/adopted_pets

Primary LanguageJupyter Notebook

Will a pet be adopted

Contents

The repo contains the following files:

  • data.py: this contains functionality to retrieve task data, and split it into train/val/test datasets.
  • engineering.py: this allows for feature engineering of the categorical variables.
  • modelling.py: this provides all ML functionality - training, predicting, evaluating, saving, loading.
  • main.py: this is the main script which ties all the parts together to complete the task.
  • model_dev.ipynb: this Jupyter notebook contains the development of task 1 -- EDA, and model development -- before
  • it was turned into python scripts.
  • artifacts: this contains the model output of the XGBoost Classifier.
  • test_predict.py: contains a single unit test to test the predict function.

Set up

To retrieve the project code, use the following command:

git clone https://github.com/justingodden/adopted_pets.git
cd adopted_pets

Testing

NOTE: it is recommended to run the tests first before running the project code, as the predict function test is set up to work on the current saved ML model file, and running the project code will overwrite the model.

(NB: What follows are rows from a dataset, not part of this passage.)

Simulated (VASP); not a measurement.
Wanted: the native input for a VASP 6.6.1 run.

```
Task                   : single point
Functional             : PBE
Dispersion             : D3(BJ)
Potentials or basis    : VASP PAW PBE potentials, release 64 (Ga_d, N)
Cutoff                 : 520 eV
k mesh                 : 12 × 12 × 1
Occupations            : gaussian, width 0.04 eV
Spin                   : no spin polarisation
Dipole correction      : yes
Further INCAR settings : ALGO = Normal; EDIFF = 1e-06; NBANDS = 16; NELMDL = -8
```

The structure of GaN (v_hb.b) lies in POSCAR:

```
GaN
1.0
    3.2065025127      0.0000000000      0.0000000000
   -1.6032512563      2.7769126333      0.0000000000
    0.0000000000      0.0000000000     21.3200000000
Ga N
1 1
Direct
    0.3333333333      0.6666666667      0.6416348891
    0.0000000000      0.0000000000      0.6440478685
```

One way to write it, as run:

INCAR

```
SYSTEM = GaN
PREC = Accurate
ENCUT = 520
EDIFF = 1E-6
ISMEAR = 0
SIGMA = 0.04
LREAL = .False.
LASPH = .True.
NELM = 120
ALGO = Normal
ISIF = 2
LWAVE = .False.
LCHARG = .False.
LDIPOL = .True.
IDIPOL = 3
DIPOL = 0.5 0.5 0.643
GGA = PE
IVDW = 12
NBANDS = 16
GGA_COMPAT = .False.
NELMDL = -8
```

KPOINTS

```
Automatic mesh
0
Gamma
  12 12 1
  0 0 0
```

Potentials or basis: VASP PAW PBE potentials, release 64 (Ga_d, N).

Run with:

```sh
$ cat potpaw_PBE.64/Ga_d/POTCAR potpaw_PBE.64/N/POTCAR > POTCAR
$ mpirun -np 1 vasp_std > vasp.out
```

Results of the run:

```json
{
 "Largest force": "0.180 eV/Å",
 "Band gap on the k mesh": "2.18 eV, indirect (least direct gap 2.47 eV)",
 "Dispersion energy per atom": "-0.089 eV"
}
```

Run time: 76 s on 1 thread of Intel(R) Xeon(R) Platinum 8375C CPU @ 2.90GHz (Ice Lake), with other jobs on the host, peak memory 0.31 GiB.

To run the predict function unit test, use the following command in the project root directory:

pytest

Running

To run the main file, use the following command in the root directory:

python main.py

An 'output' folder will be created with a results.csv file inside containing all the predictions generated with the trained XGBoost model.

The model file in the artifacts folder will also be overwritten with each running of the script.